Design of the Dictionary subsystem

Separation of Word and Kanji dictionaries

A kanji dictionary is different from a word dictionary in that the kanji dictionary is ordered by ideographs and provides information about different words and meanings represented by a ideograph, while a word dictionary has words as atomic entries and contains information about their spelling and meaning. Thus the data models of the dictionary types cannot be unified (I think).

Word Dictionary

Goals

  1. Abstract data model so that different dictionary formats can map to the same model.
  2. Allow dictionary entries to have arbitrarily detailed information.
  3. Enable dictionary implementations to extend the data model with data specific to the dictionary.
  4. Presentation: concise and complete presentation modes for dictionary entries.
  5. Backwards compatible with Parser requirements.
  6. Efficient implementation (space requirement) for dictionaries which only support a minimum of information (e.g. EDICT: 1 word/1 reading/translations)

New Word Dictionary Entry Model

Each dictionary consists of a list of dictionary entries. Each dictionary entry has several fields, depending on the dictionary format; e. g. word, reading, translations, notes, ...
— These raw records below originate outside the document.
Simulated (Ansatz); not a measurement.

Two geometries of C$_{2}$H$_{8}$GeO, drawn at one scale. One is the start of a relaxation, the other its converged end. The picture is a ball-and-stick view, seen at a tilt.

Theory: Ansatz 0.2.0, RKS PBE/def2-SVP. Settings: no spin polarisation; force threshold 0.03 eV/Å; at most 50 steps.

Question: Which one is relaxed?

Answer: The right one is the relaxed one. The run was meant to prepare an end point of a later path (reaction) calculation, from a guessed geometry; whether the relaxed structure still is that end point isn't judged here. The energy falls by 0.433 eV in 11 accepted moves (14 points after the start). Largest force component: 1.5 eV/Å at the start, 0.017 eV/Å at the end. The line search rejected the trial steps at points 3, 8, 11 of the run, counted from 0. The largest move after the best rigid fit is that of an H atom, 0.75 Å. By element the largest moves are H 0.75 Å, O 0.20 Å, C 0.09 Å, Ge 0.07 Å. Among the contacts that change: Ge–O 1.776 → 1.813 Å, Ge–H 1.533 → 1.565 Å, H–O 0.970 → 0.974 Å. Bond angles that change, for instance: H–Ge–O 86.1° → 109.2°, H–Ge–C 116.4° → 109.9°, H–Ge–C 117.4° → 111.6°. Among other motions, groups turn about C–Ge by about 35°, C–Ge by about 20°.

Only word/reading and translations are hardcoded as methods in interface DictionaryEntry. All other entry data which a dictionary might supply is stored as attributes. Different dictionary formats may support different attributes.

elements of a dictionary entry:
WORD

One or more distinct spellings (okurigana/katakana/romaji/irr. spellings). Although the field is named WORD, it may contain whole phrases or sentences.

attributes (per word):

  • irregular spellings and "mis-spellings"; from JMdict.dtd: irregular okurigana/incorrect kanji usage/obsolete kanji usage Dictionary entries in some dictionary might only be marked with "irregular" or noted in brackets (WadokuJT)
  • okurigana of kanji/words
  • priority
READING

One or more readings of the word, spelled in hiragana + punctuation marks (support katakana/romaji readings?). More than one reading is only allowed if (a) the meaning (translation and all attributes) of all readings are identical and (b) the spelling of the reading does not conflict with any word part okurigana.

attributes:

  • pronunciation
  • irregularities; from JMDict.dtd: irregular okurigana/irregular kana usage/obsolete kana usage
  • gikun (reading of a kanji by meaning)
  • frequency: rare
  • humble usage
  • priority
MEANING

translations and information.

translation: One or more distinct ranges of meaning (rom). Each rom consists of one or more groups of closely related meanings (crm). Each crm is one or more synonymous definitions.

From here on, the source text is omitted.